Fitting in in college
I went back to college as a mature student in my twenties. Never before had I felt old until I spent time in the Arts block in Trinity. (Also, never had I seen so many orange people. It was like the aftermath of some terrible Sunny D explosion.)
English students can be very intense. Very arty. Very interesting with their outfit choices. . Sometimes they cry -usually while reading. I would catch students alone in one the small gardens reading (bonus points if it’s Ulysses) photogenically and utterly engrossed (extra bonus points if up one of the trees). “I’m in Trinity. I’m wearing tight jeans. I’m smoking a pipe. Ironically.”
Now do not think I’m against Trinity students or intense artiness, far from it. I wanted to be one. I wanted to be intense and have views about stuff. I wanted to care about issues and be… earnest. However that was not possible. I don’t care. I’m apathetic and lazy. I’ll just go along with my friend’s points of view and beliefs because I assume they’ve considered them better than I have. I look at politicians and protesters and students in tutorials and think “It must be exhausting having all those opinions.”
One day I forgot my glasses and was squinting at the wall trying to see the time. I looked at a young man with an auburn afro and he flinched. Slightly concerned, I made the same face in the bathroom mirror and discovered I looked like an angry monkey crossed with Gollum. Like the troll of the arts block.
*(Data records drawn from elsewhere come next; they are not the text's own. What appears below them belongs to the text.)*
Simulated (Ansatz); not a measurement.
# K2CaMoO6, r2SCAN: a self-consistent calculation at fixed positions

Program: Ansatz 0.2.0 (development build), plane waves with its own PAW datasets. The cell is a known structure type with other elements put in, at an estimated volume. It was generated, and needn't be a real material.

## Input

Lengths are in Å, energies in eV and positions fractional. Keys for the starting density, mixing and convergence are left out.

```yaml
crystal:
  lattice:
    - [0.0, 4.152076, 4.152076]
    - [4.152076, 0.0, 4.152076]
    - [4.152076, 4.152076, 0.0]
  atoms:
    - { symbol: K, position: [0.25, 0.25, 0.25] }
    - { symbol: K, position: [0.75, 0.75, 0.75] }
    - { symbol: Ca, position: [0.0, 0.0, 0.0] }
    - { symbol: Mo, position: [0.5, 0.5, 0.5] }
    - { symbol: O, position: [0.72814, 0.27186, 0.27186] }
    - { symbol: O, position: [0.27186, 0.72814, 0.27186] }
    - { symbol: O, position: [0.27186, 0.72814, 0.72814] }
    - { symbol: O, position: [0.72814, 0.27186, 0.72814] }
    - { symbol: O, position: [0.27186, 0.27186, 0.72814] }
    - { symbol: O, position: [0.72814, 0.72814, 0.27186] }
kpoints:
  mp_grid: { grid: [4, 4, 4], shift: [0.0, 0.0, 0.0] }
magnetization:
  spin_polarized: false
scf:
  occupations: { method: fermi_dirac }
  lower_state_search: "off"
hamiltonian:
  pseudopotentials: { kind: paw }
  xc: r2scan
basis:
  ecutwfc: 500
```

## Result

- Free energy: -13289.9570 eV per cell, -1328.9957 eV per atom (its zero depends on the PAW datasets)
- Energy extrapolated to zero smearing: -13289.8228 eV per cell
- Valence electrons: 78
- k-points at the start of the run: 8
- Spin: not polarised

I now feel like perhaps I was just having some sort of quarter life crisis - the sudden and shocking realisation that I was no longer 16. I remedied this by buying leather and bleaching my hair platinum blonde. I once wore leather thigh high boots to a history lecture with a dress and leather jacket and grunged up eye makeup. I went from Arts block troll to Arts block (down on her luck) Hooker. Fitting in is hard.